Implications of Siemens PLM Software's acquisition of CD-adapco
On Monday Jan. 26, 2016, German engineering company Siemens acquired U.S.-based CFD simulation software developer CD-adapco. This is a big coup for Siemens, since CD-adapco (Computational Dynamics-Analysis & Design Application Company Ltd) was the largest, privately owned CFD company in the world. We spoke with Predictive Engineering’s George Laird on the possible implications for the CFD services and consulting landscape.
Bjorn: Let’s jump in – will this change anything?
George: CD-adapco and more specifically Star CCM+ (computational continuum mechanics) has been the CFD metric against which other CFD codes are often measured. Having this code as part of the Siemens PLM Software family will allow us to have direct access for consulting service and sales.

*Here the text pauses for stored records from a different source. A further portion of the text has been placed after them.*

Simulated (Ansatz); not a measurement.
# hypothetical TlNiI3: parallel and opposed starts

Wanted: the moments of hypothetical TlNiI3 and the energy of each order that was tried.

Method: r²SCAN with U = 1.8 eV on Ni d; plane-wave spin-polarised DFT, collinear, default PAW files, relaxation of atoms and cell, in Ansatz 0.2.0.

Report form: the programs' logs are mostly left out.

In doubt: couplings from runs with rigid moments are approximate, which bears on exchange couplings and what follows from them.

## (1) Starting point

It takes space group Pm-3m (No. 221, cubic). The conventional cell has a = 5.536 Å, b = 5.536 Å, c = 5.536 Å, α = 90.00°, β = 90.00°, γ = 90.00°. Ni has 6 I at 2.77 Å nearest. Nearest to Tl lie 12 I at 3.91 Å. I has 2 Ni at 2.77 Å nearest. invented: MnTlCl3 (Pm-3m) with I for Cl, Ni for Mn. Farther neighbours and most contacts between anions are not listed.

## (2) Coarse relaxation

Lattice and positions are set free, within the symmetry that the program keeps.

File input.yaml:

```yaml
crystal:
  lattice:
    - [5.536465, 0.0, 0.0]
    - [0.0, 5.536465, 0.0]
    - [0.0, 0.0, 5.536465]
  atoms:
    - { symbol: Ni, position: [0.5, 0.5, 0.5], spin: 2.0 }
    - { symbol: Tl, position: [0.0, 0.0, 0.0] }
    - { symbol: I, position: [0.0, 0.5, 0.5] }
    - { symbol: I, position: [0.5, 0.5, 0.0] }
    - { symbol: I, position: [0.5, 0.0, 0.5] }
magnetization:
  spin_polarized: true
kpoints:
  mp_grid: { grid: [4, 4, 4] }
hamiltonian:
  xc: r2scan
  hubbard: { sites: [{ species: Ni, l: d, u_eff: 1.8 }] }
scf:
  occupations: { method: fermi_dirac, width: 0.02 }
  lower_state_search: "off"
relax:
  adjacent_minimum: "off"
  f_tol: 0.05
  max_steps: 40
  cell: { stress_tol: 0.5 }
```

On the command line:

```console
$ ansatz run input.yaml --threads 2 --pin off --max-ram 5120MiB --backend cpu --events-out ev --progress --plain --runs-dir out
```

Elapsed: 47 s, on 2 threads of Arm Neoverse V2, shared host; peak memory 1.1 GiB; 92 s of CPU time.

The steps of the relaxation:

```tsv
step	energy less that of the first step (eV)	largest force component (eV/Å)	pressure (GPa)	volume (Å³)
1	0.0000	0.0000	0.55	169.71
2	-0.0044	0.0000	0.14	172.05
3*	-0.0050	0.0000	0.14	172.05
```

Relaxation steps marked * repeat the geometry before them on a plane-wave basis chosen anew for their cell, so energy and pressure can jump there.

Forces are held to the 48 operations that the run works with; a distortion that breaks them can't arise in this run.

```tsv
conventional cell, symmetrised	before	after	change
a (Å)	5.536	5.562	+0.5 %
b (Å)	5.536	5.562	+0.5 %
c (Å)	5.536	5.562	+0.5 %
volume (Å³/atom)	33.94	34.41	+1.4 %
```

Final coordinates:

Bjorn: Is there a downside for David getting swallowed by Goliath?
George: I’m a realist and I’m sure there is a bit of a downside, but the upside is that CD-adapco was a bit isolated as a niche CFD stand-alone company. By being part of Siemens PLM Software, they will have access to immense resources and a very professional worldwide technical support and sales infrastructure. For us, with our relationship with Applied CAx (a Siemens PLM Software reseller), we will have direct access to Star CCM+ and are very excited to start using it.
Bjorn: Okay – but what does it mean for the CFD analyst?
George: In today’s engineering environment, most companies want their engineers to be multi-disciplined and multi-tasked. Having a broader base of CFD resources (Siemens and Predictive) will allow companies to more easily leverage their CFD investment.
Bjorn: Could you boil this down a bit and cut out the jargon?
George: Basically when your engineer is getting killed by 60 hour weeks and starting to hate the CFD world, one will find a much larger base of engineering resources using Star CCM+ through Siemens and Predictive Engineering.